Motorola Launches Wi-Fi Only Windows Phone
It looks like a Windows Mobile phone, but it’s got no cellular. Motorola thinks this could save money for your corridor warriors
Motorola has launched a set of Windows Mobile phones in Europe, that don’t have cellular access. They are Wi-Fi only devices intended for “corridor warriors” who work on campus.
Voice over Wi-Fi is often proposed as a way to reduce the bills of staff who use their mobile phones while on-site, but away from their desks. Vendors such as Agito and DiVitas usually offer dual-mode devices – smartphones with Wi-Fi that operate indoors and outdoors.

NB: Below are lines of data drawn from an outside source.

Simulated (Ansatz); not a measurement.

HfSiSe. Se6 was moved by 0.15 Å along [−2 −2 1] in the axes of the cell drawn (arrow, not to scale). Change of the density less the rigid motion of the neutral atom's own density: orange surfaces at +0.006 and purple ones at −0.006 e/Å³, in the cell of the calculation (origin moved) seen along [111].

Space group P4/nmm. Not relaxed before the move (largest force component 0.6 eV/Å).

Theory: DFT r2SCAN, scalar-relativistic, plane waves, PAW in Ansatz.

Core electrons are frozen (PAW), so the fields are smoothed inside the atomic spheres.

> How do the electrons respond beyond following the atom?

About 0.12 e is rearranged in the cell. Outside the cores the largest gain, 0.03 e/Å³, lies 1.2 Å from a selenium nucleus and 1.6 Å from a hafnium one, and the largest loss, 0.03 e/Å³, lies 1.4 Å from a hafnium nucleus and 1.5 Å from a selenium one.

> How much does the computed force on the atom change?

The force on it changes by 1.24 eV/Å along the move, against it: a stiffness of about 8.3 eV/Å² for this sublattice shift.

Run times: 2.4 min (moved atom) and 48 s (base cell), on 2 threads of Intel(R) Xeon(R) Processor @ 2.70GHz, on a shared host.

The TEAM devices (Total Enterprise Access and Mobility) are different from that: they look and feel like chunky (150g) mobile phones, but they are actually Wi-Fi only handsets, designed to act as a replacement to corporate PBX extensions. “This is the first Wi-Fi only Windows Mobile 6.1 platform,” said Michael Womeldorph, director of product marketing at Motorola. “It looks like an extension on the PBX, but it is actually a SIP-integrated phone, and it can run applications, email and Internet browsing.”
The phone also does “push-to-talk” using Motorola’s iDEN engine, a walkie-talkie function much better known in the US than in Europe, and which can be integrated with existing two-way radios, said Womeldorph.
The phones are intended for companies such as retailers and warehouse businesses, that have good wireless LANs and plenty of mobile staff working on campus. Despite the growth of dual-mode phones, Infonetics Research has predicted that the number of single-mode WiFi phones used by enterprises in EMEA will continue to grow at a rate of 28.2 percent up till 2013
The phones are the first marriage of Motorola’s cellphone business and its enterprise mobility division (formerly Symbol Systems), said Womeldorph. Previously the Trapeze technology has produced the MC series of ruggedised handhelds, but these have been PDAs rather than smartphones. Unlike DECT phones or earlier voice on Wi-Fi phones, they allow more applications, he said.
UK prices have not yet been announced, but the phones are expensive compared to subsidised dual-mode phones, costing US$699 or US$749 for a semi-rugged phone in the US $2999 for a server that supports up to 4500 devices. However, they do not tie the company into any cellular voice and data charges, and are robust enough to last for several years, said Womeldorph: “The operating cost on this is zero.”
The phones have 128M of RAM which can be expanded using a micro SD card, and have other normal phone features such as Bluetooth. Introduced to the US in 2008, there are apparently around 50 installation using the phones.